Oct 21, 2011

The Calm Before

I have recently been involved in numerous conversations with many of my friends about being in a position of calm and assurance. A few of them are satisfied with where they are at, and others want to be satisfied but can't quite get there. I tend not to fully believe those who say they are content with what they have, because I have rarely been content with the position I am in. In fact, it seems like every person I talk to is striving for something new. It comes out in conversations that usually look like this...

Me: "So how's life?"
Person: "It's going really well I just got a new job that I am really excited about."
Me: "What do you do?"
Person "Well, it's kind of a lower level position right now but I should be able to move up quickly, and the pay isn't great but hopefully if I stick it out the pay is really good!"
Me: "So what happened to that one thing you were working on, you seemed really stoked and passionate about that?"
Person "Well...I just never really pursued it like I could have, and no one seemed interested in helping me, and it's hard to do something that doesn't pay you well, or at all. I feel like my life is leading in a different direction for now."
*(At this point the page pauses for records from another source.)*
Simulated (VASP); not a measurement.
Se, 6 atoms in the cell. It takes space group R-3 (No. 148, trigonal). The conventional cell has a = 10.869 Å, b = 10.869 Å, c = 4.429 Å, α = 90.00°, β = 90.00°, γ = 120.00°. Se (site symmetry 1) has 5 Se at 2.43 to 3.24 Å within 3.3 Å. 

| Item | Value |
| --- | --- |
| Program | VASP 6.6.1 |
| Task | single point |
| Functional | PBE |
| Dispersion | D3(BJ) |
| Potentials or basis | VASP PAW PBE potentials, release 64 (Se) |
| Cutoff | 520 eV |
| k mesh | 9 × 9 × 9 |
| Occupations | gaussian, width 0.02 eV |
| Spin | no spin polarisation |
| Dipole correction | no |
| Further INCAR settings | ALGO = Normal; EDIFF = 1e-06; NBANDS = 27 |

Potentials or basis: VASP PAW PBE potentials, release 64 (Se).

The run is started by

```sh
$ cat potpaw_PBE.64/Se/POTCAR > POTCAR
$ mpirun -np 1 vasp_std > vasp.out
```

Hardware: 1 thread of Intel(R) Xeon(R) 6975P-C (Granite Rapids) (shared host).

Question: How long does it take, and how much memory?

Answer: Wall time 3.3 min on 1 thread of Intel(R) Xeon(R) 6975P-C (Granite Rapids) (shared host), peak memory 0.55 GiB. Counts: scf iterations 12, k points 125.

To be honest, I am the "person" in most of those conversations and "me" is usually played by my friends and family members. I have also decided that this conversation occurs way more than it should. This uneasiness is caused by what I would call "the storms" that occur daily in my life. A storm is a confrontation with my boss, a paycheck that doesn't equal my bills, seeing the successes of someone else that I want, etc... All of this and more decides how whether my day is spent on the boat being productive, or getting tossed around by the seas never moving forward and even sailing in the right direction. My solutions so far have been less than fruitful to say the least. An impromptu job search, a new scheme to make money, a half thought creative idea, or any kind of quick fix that will make me the most successful, happy, and interesting man in the world ("Stay thirsty my friends").Needless to say, this never works and I end up spending the rest of my day on Face book stalking my friends Holiday pictures from their junior year of college. The storm goes away, not because I sailed out of it, but because I gave up and now I am back where I started. It's like I have woken up on my boat not realizing where I am, and feeling more defeated than when the storm came.

So here I am again sitting in the calm before the inevitable storm; which meteorologists say is due to hit at around 8:00am Monday morning, but could come as soon as late Sunday evening. But what if the storm didn't have to come? What if it was not an inventible force in our lives? Maybe just maybe we can control the weather and the storms don't need to happen.

I had a professor at the University of Colorado that asked me " When was the last time that you truly enjoyed where you were at in that moment...Maybe at a football game or at home, but you didn't think at all about what you were doing later that night or 5 min. from then for that matter?" I was amazed; I could probably count those occurrences on one hand. But as I sit here at work on a Friday afternoon at 2:00pm, this memory came rushing back, reminding me to not only take a step back, but enjoy this where I am at. I don't believe that there has to be a storm after the calm. Sometimes the calm needs to last longer than we tend to let it; especially when we are the ones allowing the storms to take place and take over our lives.

 I see things clearer without rain and wind blowing in my eyes. It's time to stop letting the storms win, and move forward in confidence and calm; with the expectations that we are pointed in the direction of the things we were meant to do. So enjoy the weekend...and know that the weatherman is usually wrong.